Thursday, June 07, 2007

Ramming Speed

I have some friends in the Green movement and naturally they are extremely anti-automobile. And let’s face it, they’re absolutely correct. Our 20th century love affair with the car may be the death of us all. Noxious emissions that poison the air, acres of pavement, an expensive and wasteful infrastructure, and a staggering reliance on fossil fuels are the sad legacy of the automobile, to say nothing of the daily horrific carnage on the roads and highways. But in their crusade to curb the car, my Green friends may also be saving lives in a completely unexpected way. Of course, I’m referring to Justifiable Parkade Homicide.
When I’m driving in a parking lot searching for an empty space, I always try to be considerate to the other drivers. I don’t stop in the middle of the row, blocking traffic, unless it’s pretty obvious that someone is just about to pull out and free up a space. I don’t stop and wait on the slight chance someone may return to their car in the next ten minutes. Sure, if you wait long enough, eventually someone’s going to return to their car and free up their space right in front of you (unless the world ended while you were waiting and, boy, wouldn’t you feel stupid then?). But is it worth the impotent aggravation of just sitting there doing nothing? I say if you can’t find a place to squeeze into where you are, you should move on and look for somewhere else to park it.
Other people don’t feel the same way as I do. Some feel it’s their right to hold up as many other drivers as possible while waiting for a parking space to be vacated. Pedestrians don’t do this. How many times have you seen a person stand in the middle of the sidewalk blocking other pedestrians on the slight chance that a space may open up at the bus stop?
I was recently a passenger in a friend’s car in the View Street Parkade in Victoria. As we entered a new row of parked cars, he stopped his, apparently intent on waiting. It didn’t help that this particular level of the parkade was also used as a pedestrian throughway. Office workers on their way to be late back from lunch scurried by, tantalizing us by walking past the parked cars. After ten minutes, my friend noticed my annoyance, manifested by my tapping the dashboard loudly. And not in time to the beat of the music on the radio.
“We can wait,” he said. “We’re not in a hurry.” This was a debatable point. Did I really want to waste ten minutes crammed in a car so my friend could walk fifty feet to the exit instead of a hundred? (If I was a professional, I could have charged him by the minute for wasting my time.)
“Yeah, but what about the guy following us?” I asked. A car had driven into view behind us. “He might be in a hurry.”

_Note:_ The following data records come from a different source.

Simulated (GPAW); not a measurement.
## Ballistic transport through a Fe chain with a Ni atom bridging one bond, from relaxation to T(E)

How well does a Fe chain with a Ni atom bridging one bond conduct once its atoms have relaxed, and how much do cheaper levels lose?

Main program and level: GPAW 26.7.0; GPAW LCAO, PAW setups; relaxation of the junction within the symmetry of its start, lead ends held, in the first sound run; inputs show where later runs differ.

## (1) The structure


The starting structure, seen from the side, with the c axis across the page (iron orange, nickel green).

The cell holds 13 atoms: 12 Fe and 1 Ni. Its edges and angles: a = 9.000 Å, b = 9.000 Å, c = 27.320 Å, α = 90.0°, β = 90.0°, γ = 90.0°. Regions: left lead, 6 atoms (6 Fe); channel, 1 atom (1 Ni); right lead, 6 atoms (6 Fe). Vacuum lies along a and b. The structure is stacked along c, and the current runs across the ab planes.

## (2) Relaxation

“He isn’t. He hasn’t passed us.”
I glanced outside our car. My friend had somehow maneuvered it so it blocked the entire passage. I can just imagine what the guy behind us was thinking, because I’ve thought it myself a hundred times: why isn’t common sense a prerequisite for a driver’s license? “He can’t pass us,” I said. “It’s too narrow. You haven’t left enough room for him to get around us on either side.”
“Look, he’s not even on our bumper,” he said, checking his rear-view mirror and growing angry at my impatience. “He’s way back there.”
My friend was correct. The other driver was way back there. Then I sensed what he was up to. “He’s making sure he’s got enough room to achieve ramming speed,” I said.
My friend was still very nonchalant about the whole business. But what if this guy had been a lawyer on his way back from lunch to be late for his first afternoon appointment. Now he really was going to be late, and it was our fault. “If he was actually in a hurry,” my friend said, “he’d honk his horn.”
I checked the other driver in the rear view again. “He’s too busy shaking his fists.” I’ve never seen a face so red before. Or such foaming at the mouth. Or a windshield fog up so fast. I rolled down my window. “He’s also making a comparison between your family lineage and exotic farm animals.”
I’m not telling you this simply to embarrass my friend. That’s only part of the reason. It’s also to save his life. One day, he’s going to pull this stunt on a disgruntled postal worker and that’ll be it – out comes the Uzi and my friend is Hyundai Helper. The worst part is that no jury in the world would convict the killer. We’ve all been there, right? Justifiable Parkade Homicide. (With my friend’s luck, the judge will turn out to be that poor guy we delayed. “I remember the victim well. RJK 042. As a judge, I can’t condone violence or vigilantism, but the bastard had it coming.”)
So remember, don’t plug up traffic in a parkade waiting for a space to open. You’re annoying people, wasting fuel, and polluting the planet. The life you save might be your own.